Spendel is a native of Poland whose life has ranged from running a pizza business in Katowice to obtaining a master’s degree in sociology from the University of Silesia, in the same city. He also studied at Jagiellonian University, in Krakow, and Georgetown, in Washington, D.C.

He added, “So I can say that I am old-school liberal and old-school globalist, but these terms were stolen by the left — and the right-wing movement accepted the new terminology. I am not very happy about it.”

Project Arizona began in 2017 with six participants from three nations, Poland, Ukraine, and Georgia. In its third year with the Class of 2019, the program has reached far beyond Europe to include Venezuela, Nepal, and Mexico as well as Ukraine, Poland, and Russia as the homelands of the current six participants.

Their focus is the successful founding ideals of the United States, which they hope to nurture back home, constitutionalism, liberty, capitalism, and entrepreneurship. Spendel chose Phoenix as a location where he sensed dynamism and self-confident individualism.

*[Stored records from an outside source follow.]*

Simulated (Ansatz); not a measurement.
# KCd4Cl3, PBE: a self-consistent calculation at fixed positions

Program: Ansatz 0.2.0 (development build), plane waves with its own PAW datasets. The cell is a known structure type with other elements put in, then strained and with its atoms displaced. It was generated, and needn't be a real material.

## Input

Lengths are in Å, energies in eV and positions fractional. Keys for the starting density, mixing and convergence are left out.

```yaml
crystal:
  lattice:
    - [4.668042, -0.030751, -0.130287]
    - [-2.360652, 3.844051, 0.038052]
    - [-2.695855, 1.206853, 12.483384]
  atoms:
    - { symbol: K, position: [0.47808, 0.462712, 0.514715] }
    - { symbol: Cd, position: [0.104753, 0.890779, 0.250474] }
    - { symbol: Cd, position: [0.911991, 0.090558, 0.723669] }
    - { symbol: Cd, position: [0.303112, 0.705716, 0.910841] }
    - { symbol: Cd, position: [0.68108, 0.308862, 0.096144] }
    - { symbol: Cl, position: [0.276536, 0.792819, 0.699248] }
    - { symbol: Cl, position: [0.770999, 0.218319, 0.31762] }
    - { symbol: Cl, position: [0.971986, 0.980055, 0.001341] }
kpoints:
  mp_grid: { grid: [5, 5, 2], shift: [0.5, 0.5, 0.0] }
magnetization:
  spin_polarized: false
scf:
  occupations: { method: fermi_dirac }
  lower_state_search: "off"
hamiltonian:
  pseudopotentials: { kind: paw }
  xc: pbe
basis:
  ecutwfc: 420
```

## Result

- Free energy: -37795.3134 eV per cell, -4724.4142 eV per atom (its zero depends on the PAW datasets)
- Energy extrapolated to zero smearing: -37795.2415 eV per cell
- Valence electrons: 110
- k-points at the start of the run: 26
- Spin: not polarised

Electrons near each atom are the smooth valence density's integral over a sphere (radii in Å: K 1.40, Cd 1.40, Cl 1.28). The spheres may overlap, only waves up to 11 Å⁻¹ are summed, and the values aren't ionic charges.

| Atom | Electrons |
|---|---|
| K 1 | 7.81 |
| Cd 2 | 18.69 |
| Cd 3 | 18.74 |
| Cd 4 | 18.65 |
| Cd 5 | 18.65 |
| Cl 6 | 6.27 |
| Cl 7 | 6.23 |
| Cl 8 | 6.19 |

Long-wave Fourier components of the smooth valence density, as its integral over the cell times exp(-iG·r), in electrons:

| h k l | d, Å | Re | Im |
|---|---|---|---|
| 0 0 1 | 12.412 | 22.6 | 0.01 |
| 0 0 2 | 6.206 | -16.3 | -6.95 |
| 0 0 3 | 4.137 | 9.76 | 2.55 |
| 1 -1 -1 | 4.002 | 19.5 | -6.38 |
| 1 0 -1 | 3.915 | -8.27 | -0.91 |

During the three-month program, they study at Arizona State University, in Tempe, engage in internships with liberty-minded organizations, make field trips and find time for Southwestern sightseeing.

One of their stops is a visit with the Arizona Project Tea Party having one of its weekly meetings in north Phoenix. It’s called “Project Arizona meets the Arizona Project.”

Project Arizona’s Facebook page noted the March 11 visit by saying the people at “Arizona Project are very patriotic, and it makes them happy that we care about American founding principles and the Constitution.”

The Wanderer asked Spendel if Europeans might regard patriotism negatively after its exaggerated version led to two world wars ravaging their lands in the twentieth century.

Spendel replied that patriotism that isn’t chauvinistic can “be a good thing. Especially when it’s patriotic to give a salute to the Constitution that is such freedom-spirited as the American one. In other words — patriots in America, conservatives, they do conserve truly classical liberal ideals, and that’s really great. But also having a sense of community is a positive thing, from the social point of view.”

Driving straight over from an evening class at Arizona State University, Project Arizona’s liberty-seekers dived into a pizza dinner that had been ordered for them at the Arizona Project offices, then Spendel saluted the Tea Party group’s outlook.

“I like what you do a lot . . . strong fighters for Arizona, for freedom,” he said. “. . . Our mission has not changed. . . . Our mission is to empower young leaders” with U.S. ideals. “We believe that Arizona is a special place,” where “most of the people still believe that they are masters” of their freedom.

“Hard work, very low taxes . . . low interference of the government . . . very well embedded here in Arizona,” Spendel said.

He said there were around 100 applicants for this year’s program. “We needed to make choices, tough choices” about who would carry forward the freedom message.

Spendel said he first came here “exactly 10 years ago. . . . I always had a love for Arizona,” which “gave me a lot of belief and confidence that the cause of freedom is not finished. . . . Arizona is on the forefront of this battle of liberty.”

Ron Ludders, chairman of the Tea Party group, spoke up to say that Venezuela once was a prosperous and wonderful country, but socialism took that away. When Ludders added that U.S. students who express admiration for socialism haven’t had to live under it, the Project Arizona participants all nodded in agreement.

Krzysztof Moszynski, of Poland, referring to Soviet Communism’s previous domination of his country, said, “Unfortunately, the bear was holding us very tight.” The result, he said, is that even today, often people “don’t know how to do” liberty.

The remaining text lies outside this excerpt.